There is so much more to say about Notre Dame Cathedral. I don’t take the opportunity to revisit our Huguenot ancestors as often as I should. Among the German and Swiss who settled in Lexington District were quite a few Frenchmen.

Most Reformation thought came from Paris universities and churches. Its strongest leaders were both lawyers and clergymen. The French Revolution came from the streets and fields of France. The seed of Reformation took root in its universities and religious institutions.

The French and Indian Wars made it risky to linger too long on this group of settlers. They redeemed themselves with vital French aid during the American Revolution. To our west were two settlements with French connections in the Palatinate settlement of Londonborough in Cuffeey Town and Hard Labor Creek area. There is a monument at this site to mark their presence in the South Carolina Upcountry.

Many of these people resettled in Lexington and the Dutch Fork. They did so when the London-borough settlement began to fail. You will see many French names in the South Carolina Midlands and southern Lexington County. Many rose to prominence when the South Carolina College began to form and the new capital of Columbia was laid out.

You will see French names on public buildings and Columbia’s streets.

John Calvin, a Frenchman, was one of the major influences on French emigration to America. Calvin believed the state and church were jurisdictionally separate. Each was ordained by God: one civil, the other ecclesiastical. They believed every human could serve God in every area of his life without being a priest or nun. This developed into the Protestant work ethic me know today.

Calvin was studying theology at the University of Paris when he experienced his conversion to Protestantism. He described it as “God subdued my soul to docility by a sudden conversion.”

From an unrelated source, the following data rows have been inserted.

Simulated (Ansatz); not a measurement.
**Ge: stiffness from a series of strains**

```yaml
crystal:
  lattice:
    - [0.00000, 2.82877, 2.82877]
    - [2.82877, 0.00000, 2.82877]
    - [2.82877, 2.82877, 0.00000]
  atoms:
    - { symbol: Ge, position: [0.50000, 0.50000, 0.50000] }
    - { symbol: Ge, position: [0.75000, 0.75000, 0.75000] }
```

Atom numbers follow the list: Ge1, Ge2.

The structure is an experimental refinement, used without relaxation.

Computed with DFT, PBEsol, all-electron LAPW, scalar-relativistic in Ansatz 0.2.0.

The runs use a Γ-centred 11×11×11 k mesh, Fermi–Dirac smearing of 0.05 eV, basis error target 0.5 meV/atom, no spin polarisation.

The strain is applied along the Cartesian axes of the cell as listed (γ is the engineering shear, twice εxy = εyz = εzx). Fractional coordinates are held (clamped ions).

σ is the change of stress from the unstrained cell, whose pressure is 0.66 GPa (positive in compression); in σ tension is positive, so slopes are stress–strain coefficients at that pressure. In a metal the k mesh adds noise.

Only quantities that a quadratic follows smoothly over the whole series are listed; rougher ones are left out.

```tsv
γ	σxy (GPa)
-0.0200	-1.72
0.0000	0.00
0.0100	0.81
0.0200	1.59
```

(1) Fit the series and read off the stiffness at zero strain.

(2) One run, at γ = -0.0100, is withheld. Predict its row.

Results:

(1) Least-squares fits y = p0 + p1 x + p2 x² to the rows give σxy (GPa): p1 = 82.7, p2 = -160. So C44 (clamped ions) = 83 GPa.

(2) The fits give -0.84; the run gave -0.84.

Protestant scholars were driven into Europe from England, many into Geneva. It was during this time an English language Bible was produced which had a Calvinistic leaning. It was a dangerous time for Reformers and some met their death by burning at the state.

In May 1535 monasteries were dissolved, mass abolished, and papal authority renounced.

John Calvin died in Geneva of tuberculosis on May 27th, 1564 and is buried in an unmarked grave in Geneva.